I think the danger with assuming that promotion is easier in the net age ignores the market realities that necessitate being heard over the static.  The flipside of marginalizing the old model is that you have fewer traditional labels willing or able to curate and a lot of subpar music being rushed to market before it is ready.  This has going on for some time since the dawn of Napster and the likes of Rapidshare, torrents and Megaupload over the years making music "free" have only made this problem worse.  I think it is also problematic to ignore the economic implications of this.  I think the current model discourages a lot of serious musicians who see barely any compensation for their work in favor of weekend hobbyists.  I think a case could be made that artists would generally release higher quality music if they had more "skin" in the game that they would stand to lose if their latest masterpiece stiffed.

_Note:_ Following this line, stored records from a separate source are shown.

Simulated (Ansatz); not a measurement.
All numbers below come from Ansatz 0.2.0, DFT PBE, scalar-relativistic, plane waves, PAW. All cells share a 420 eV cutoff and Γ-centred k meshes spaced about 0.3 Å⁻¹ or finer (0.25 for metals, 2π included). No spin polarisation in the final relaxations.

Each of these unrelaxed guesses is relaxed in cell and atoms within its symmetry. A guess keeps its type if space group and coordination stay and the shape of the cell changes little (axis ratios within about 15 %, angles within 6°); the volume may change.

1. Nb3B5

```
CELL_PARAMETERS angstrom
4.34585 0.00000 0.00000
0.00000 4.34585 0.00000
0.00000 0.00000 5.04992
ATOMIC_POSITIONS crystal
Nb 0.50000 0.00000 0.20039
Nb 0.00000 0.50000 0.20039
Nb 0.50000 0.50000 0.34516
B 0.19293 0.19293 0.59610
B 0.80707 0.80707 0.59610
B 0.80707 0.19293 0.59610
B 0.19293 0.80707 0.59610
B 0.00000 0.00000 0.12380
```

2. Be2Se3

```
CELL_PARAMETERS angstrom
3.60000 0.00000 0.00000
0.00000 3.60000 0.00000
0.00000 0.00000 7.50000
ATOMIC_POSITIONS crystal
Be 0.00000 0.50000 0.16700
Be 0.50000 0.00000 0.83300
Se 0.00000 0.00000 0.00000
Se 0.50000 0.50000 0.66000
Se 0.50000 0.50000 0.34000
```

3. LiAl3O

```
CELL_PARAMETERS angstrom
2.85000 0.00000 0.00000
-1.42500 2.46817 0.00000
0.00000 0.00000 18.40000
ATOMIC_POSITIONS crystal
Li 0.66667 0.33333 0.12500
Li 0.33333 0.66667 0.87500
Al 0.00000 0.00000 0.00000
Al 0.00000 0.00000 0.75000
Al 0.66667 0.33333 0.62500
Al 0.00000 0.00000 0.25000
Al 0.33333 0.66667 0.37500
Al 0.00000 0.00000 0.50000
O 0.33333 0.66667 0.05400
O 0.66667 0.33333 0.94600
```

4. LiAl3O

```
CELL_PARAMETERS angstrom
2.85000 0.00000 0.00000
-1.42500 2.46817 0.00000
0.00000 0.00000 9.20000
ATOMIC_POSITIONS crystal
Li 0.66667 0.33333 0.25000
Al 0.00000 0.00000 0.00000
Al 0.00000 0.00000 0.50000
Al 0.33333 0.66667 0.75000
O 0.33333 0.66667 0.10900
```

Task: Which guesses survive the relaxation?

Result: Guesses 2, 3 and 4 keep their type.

Of course, I had to do a lot of "promotion" in the old days of distribution that included sending out promos and getting the attention of distributors, but I don't like the new version of self-promotion much better.

Forrest

petekelly:
Thanks for posting this Forrest,
Good points all round, I feel it comes down to a personal choice for the artist. I see the need for promotion but I want to spend the minimum time on it. For example, I keep getting newsletters from The Orchard and CDbaby telling me that I can 'monetize' my Youtube channel or I can create my Spotify artist profile or the like and I just don't know if it's worth the effort. It's a fine line indeed.

I do think that too much self-promotion is counter-productive in this little world of ambient music and that the things that established bands or indie artists do, isn't necessarily relevant to the ambient world either.
   

chris23:

--- Quote from: petekelly on September 27, 2013, 01:23:43 PM ---I do think that too much self-promotion is counter-productive in this little world of ambient music and that the things that established bands or indie artists do, isn't necessarily relevant to the ambient world either.

--- End quote ---

That's a good point. The potential audience is relatively small to start with and it is accustomed to taking a more active role in searching for music. Sometimes simply having the music "out there," mailing out a few codes/discs to reviewers, and being part of an on-line community is all the self-promotion that is needed to get some exposure.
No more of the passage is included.